LAFAYETTE, La. (AP) - The U.S. Department of Justice has sided
with the American Civil Liberties Union in its challenge of
single-gender classes at a Kaplan middle school.
In April, U.S. District Judge Richard Haik denied the ACLU's
motion to stop single-sex classes at Rene Rost Middle School and
set up a plan for the school to continue the classes in August.
The Justice Department has filed a "friend of the court" brief
in support of the ACLU's appeal to the 5th U.S. Circuit Court of
Appeals.
Last year, the ACLU filed a lawsuit on behalf of a Rost parent
and her two daughters.
The lawsuit claimed that the classes violated students' rights
to an equal education, Title IX and other federal regulations.
The Justice Department brief supports ACLU's claims that the
single-sex education classes failed to meet federal regulations
governing the implementation of single-sex classes.
Rost implemented single-sex classes in August.
Federal regulations allow single-sex classes under certain
conditions: namely if the intention is to provide diversity of
education options and the program is designed to meet "particular,
identified educational needs of students," according to the
federal regulations.
The regulations also mandate "an evenhanded manner" in the
implementation of the classes and a "substantially equal"
co-educational option must be available.
Participation also must be voluntary.
There was no justifiable evidence presented in court for the
program's implementation in 2009-10 or for Haik's order that the
program may continue, the Justice Department argued in its brief.
Vermilion Parish School Board's acceptance of the program was
based on data presented by Rost Principal David Dupuis, which court
testimony and evidence showed was flawed, the brief said.

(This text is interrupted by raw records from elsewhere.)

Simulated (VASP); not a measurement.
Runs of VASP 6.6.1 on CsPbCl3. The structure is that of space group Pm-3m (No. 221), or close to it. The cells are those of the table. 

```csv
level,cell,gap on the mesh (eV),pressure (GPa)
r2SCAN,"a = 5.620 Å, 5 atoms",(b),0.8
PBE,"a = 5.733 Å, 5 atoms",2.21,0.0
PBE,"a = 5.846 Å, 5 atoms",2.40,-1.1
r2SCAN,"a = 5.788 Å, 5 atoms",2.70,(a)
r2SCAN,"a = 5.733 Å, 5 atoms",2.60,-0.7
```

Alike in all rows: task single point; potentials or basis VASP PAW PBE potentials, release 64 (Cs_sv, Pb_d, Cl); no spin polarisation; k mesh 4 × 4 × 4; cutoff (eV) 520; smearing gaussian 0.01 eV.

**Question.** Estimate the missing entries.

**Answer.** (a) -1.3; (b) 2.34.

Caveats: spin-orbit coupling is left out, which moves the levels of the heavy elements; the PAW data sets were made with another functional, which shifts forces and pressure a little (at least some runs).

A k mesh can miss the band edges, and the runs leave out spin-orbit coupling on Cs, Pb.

Without Dupuis' data, "There is no credible evidence
demonstrating that single-sex classes are supported by an
'exceedingly persuasive justification,"' the Justice Department
said.
In his April ruling, Haik criticized Dupuis and called the
school board "negligent" for its failure to investigate and
oversee the plan.
There was not sufficient evidence to prove intentional
discrimination or harm, Haik ruled.
Haik further ruled the program was proper as long as it is
"completely voluntary and there is substantially equal coed
opportunity available to every student."
In its brief, the federal agency said opportunity was not
available in 2009-10 because court testimony revealed
co-educational classes available also served as the designated
class for students with special educational needs or Individualized
Education Programs.
In court proceedings, Haik questioned the practice and his order
requires that individualized services be provided in both
co-educational and single-sex classes at each grade level.